Any material may be used for the walls of a sukka, as long as it can withstand a normal wind. The walls need not be airtight or offer protection from the sun and wind. Therefore, one may use plastic, glass, or mesh netting (SA 630:1). Stone walls are also kosher, as only the sekhakh must be characteristic of a temporary residence; the walls can be permanent. Indeed, in some places, the common practice is to open the ceiling and roof of a room in the home and place kosher sekhakh there, resulting in a beautiful sukka, pleasant to sit in even in the cold.
Le-khatḥila it is better to build a sukka with four full walls and a door that can be closed, so the sukka is comfortable and provides shelter from the sun and wind (see Rema 630:5.) Technically, however, since a sukka is a temporary residence, it is not required to have four walls; three suffice. Moreover, the third wall need not be full; technically, one tefaḥ suffices. The Sages said that this tefaḥ must be within 3 tefaḥim of one of the other walls, and the one-tefaḥ wall must extend by means of a doorway (tzurat ha-petaḥ, explained in the note). Since this law is complicated, someone who wants to save on sukka walls should be advised to put up two complete walls, and a third one which is 7 tefaḥim long (about 56 centimeters). Then, even if his sukka is large, and even if the two walls aren’t connected to one another but rather face each other, the sukka is kosher (Rema 630:3).[9]
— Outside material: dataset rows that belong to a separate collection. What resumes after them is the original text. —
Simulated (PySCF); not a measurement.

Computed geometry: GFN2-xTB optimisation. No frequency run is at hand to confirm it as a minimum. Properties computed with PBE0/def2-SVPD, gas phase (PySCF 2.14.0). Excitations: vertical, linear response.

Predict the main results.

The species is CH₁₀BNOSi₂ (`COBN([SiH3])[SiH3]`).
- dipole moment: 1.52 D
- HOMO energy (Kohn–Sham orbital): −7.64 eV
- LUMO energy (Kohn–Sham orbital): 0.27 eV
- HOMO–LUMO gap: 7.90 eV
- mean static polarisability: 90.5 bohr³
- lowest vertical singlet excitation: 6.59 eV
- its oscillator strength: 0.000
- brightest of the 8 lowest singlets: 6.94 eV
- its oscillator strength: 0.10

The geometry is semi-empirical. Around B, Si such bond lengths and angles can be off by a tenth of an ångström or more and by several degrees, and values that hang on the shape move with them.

If the two walls are parallel, since the sukka that they form is open-ended and flush, the Sages require that the third wall be a little more than 4 tefaḥim long and placed within 3 tefaḥim of one of the parallel walls. The poskim disagree as to whether there is an additional requirement to make a tzurat ha-petaḥ until the end of that side of the sukka (SA 630:3). Rema writes that if one makes a third wall of 7 tefaḥim, the sukka will be kosher in any case, with no need for lavud or a tzurat ha-petaḥ. However, if the third wall has a gap of 10 amot or more, it requires a tzurat ha-petaḥ (MB 630:18).